September 12, 2017, 07:15 AM
Filed Under: Manufacturing

NeoPhotonics Corporation entered into a Credit Agreement with Wells Fargo Bank as administrative agent and the lenders party thereto.

The Credit Agreement provides for a $50 million revolving credit facility, $30 million of which was drawn at closing. The Credit Facility includes a $5 million letter of credit subfacility.  The Credit Facility matures on June 30, 2022.  The Company will use the proceeds of the Credit Facility to pay off its existing facility with Comerica Bank and for working capital needs and general corporate purposes.

Loans under the Credit Facility bear interest, at the Company’s option, at a rate equal to either (a) the LIBOR rate, plus an applicable margin ranging from 1.50% to 1.75% per annum, based upon the average excess availability (as defined in the Credit Agreement), or (b) the prime lending rate, plus an applicable margin ranging from 0.50% to 0.75% per annum, based upon the average excess availability.  The Company is required to pay a commitment fee equal to 0.25% of the unused portion of the Credit Facility, monthly in arrears.

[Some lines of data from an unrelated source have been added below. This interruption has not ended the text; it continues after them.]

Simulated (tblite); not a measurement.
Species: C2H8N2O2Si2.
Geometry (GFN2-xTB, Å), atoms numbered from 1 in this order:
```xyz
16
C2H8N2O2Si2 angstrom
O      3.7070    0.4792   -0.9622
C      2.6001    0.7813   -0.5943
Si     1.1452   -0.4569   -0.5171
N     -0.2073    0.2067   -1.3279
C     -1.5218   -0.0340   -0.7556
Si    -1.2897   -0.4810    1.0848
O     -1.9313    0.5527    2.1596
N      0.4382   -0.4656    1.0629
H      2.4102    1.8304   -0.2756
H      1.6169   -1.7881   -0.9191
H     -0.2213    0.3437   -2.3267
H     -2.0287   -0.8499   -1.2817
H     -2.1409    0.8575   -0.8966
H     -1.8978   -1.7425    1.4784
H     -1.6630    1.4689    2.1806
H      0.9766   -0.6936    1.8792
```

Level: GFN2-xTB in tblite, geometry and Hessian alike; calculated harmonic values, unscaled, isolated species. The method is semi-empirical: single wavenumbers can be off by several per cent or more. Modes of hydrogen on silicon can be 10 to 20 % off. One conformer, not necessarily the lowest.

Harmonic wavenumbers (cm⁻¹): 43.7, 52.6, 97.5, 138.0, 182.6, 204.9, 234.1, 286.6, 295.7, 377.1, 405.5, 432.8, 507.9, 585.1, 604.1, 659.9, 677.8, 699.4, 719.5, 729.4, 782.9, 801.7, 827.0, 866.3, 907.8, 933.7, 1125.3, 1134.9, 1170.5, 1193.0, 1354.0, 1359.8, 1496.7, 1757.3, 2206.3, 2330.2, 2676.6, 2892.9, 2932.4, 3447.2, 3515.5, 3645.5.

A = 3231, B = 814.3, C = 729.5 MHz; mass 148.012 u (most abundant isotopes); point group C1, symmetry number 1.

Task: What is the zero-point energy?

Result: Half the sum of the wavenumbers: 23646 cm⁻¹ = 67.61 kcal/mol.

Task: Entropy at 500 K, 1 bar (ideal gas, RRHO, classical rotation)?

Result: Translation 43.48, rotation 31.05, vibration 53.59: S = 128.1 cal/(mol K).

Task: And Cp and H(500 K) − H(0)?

The obligations of the Company under the Credit Facility are not currently guaranteed by any of the Company’s wholly-owned subsidiaries, but may in the future be guaranteed by certain material domestic subsidiaries of the Company (collectively, the “Loan Parties”).  The obligations of the Loan Parties under the Credit Agreement and other loan documents are secured, subject to customary permitted liens and other agreed upon exceptions, by a perfected security interest in (a) all tangible and intangible assets of the Loan Parties, except for intellectual property and other certain excluded assets, and (b) all of the equity interests of the subsidiaries of the Loan Parties held by the Loan Parties (limited, in the case of the voting equity interests of certain material foreign subsidiaries and certain domestic subsidiaries that hold no assets other than equity interests of foreign subsidiaries, to 65% of the voting equity interests of such subsidiaries).

The Company is permitted to terminate or reduce the revolving commitments of the lenders and to make voluntary prepayments at any time, without premium or prepayments. The Company is not required to make mandatory prepayments of outstanding indebtedness under the Credit Agreement other than in the case that the aggregate amount of all outstanding loans and letters of credit issued under the Credit Facility exceed the aggregate commitment of all lenders under the Credit Facility.

The Credit Agreement contains customary representations and warranties and customary affirmative and negative covenants applicable to the Loan Parties and its consolidated subsidiaries, including, among other things, restrictions on indebtedness, liens, investments, mergers, dispositions, prepayment of other indebtedness and dividends and other distributions. Under the terms of the Credit Agreement, the Company is required to comply with a liquidity covenant.